How does this implementation of 1D IDCT work?

Question

I have an implementation of a Inverse Discrete Cosine Transform and I'm trying to figure out how they got to this code. So far, I've figured out that this is probably an optimized implementation of the Cooley-Tukey radix-2 Decimation-in-time for a DCT instead of a DFT (Discrete Fourier Transform).

However, I'm still at a loss about exactly what happens at each stage. I figured that the Wx constants are probably the twiddle factors.

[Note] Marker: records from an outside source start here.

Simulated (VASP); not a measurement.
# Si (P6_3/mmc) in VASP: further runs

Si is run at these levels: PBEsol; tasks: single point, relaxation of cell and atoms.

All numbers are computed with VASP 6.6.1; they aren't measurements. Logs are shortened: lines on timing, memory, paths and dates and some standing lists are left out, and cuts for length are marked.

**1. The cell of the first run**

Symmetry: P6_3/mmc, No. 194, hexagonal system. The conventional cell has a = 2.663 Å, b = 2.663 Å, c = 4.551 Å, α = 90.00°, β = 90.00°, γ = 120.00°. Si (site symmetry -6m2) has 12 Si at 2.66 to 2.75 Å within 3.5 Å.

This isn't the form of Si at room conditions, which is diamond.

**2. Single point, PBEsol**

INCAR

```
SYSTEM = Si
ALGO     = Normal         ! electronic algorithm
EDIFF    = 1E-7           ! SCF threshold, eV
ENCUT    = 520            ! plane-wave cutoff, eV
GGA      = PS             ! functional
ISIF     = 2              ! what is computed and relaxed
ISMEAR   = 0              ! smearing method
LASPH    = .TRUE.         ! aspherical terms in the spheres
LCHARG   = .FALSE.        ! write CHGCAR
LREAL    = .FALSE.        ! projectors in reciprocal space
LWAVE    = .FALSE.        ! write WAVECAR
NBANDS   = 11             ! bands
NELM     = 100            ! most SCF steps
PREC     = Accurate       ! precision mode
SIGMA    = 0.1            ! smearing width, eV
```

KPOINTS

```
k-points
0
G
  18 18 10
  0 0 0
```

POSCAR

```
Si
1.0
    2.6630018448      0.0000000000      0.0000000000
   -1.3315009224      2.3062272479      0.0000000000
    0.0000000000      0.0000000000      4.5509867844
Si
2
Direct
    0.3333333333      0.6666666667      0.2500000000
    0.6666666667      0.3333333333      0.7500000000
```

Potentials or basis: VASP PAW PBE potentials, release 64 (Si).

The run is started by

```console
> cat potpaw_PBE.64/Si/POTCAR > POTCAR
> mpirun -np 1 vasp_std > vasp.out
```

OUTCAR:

Can anybody provide a reference to an explanation, or provide some explanation to this code?

//Twiddle factors
#define W1 2841 /* 2048*sqrt(2)*cos(1*pi/16) */
#define W2 2676 /* 2048*sqrt(2)*cos(2*pi/16) */
#define W3 2408 /* 2048*sqrt(2)*cos(3*pi/16) */
#define W5 1609 /* 2048*sqrt(2)*cos(5*pi/16) */
#define W6 1108 /* 2048*sqrt(2)*cos(6*pi/16) */
#define W7 565 /* 2048*sqrt(2)*cos(7*pi/16) */

//Discrete Cosine Transform on a row of 8 DCT coefficients.
NJ_INLINE void njRowIDCT(int* blk) {
    int x0, x1, x2, x3, x4, x5, x6, x7, x8;
    int t;
    if (!((x1 = blk[4] << 11)
        | (x2 = blk[6])
        | (x3 = blk[2])
        | (x4 = blk[1])
        | (x5 = blk[7])
        | (x6 = blk[5])
        | (x7 = blk[3])))
    {
        blk[0] = blk[1] = blk[2] = blk[3] = blk[4] = blk[5] = blk[6] = blk[7] = blk[0] << 3;
        return;
    }
    x0 = (blk[0] << 11) + 128;  //For rounding at fourth stage

    //First stage
    /*What exactly are we doing here? Do the x values have a meaning?*/
    x8 = W7 * (x4 + x5);
    x4 = x8 + (W1 - W7) * x4;
    x5 = x8 - (W1 + W7) * x5;
    x8 = W3 * (x6 + x7);
    x6 = x8 - (W3 - W5) * x6;
    x7 = x8 - (W3 + W5) * x7;

    //Second stage
    x8 = x0 + x1;
    x0 -= x1;
    x1 = W6 * (x3 + x2);
    x2 = x1 - (W2 + W6) * x2;
    x3 = x1 + (W2 - W6) * x3;
    x1 = x4 + x6;
    x4 -= x6;
    x6 = x5 + x7;
    x5 -= x7;

    //Third stage
    x7 = x8 + x3;
    x8 -= x3;
    x3 = x0 + x2;
    x0 -= x2;
    x2 = (181 * (x4 + x5) + 128) >> 8;
    x4 = (181 * (x4 - x5) + 128) >> 8;

    //Fourth stage
    blk[0] = (x7 + x1) >> 8;  //bit shift is to emulate 8 bit fixed point precision
    blk[1] = (x3 + x2) >> 8;
    blk[2] = (x0 + x4) >> 8;
    blk[3] = (x8 + x6) >> 8;
    blk[4] = (x8 - x6) >> 8;
    blk[5] = (x0 - x4) >> 8;
    blk[6] = (x3 - x2) >> 8;
    blk[7] = (x7 - x1) >> 8;

}

Answer 1

I'm not an expert at DCTs but I have written a few FFT implementations in my time so I'm going to take a stab at answering this. Please take the following with a pinch of salt.

void njRowIDCT(int* blk)

You correctly say that the algorithm appears to be an 8-length Radix-2 DCT that uses fixed point arithmetic with 24:8 precision. I'm guessing the precision because the last stage right shifts by 8 to get the desired (that and the tell tale comment ;)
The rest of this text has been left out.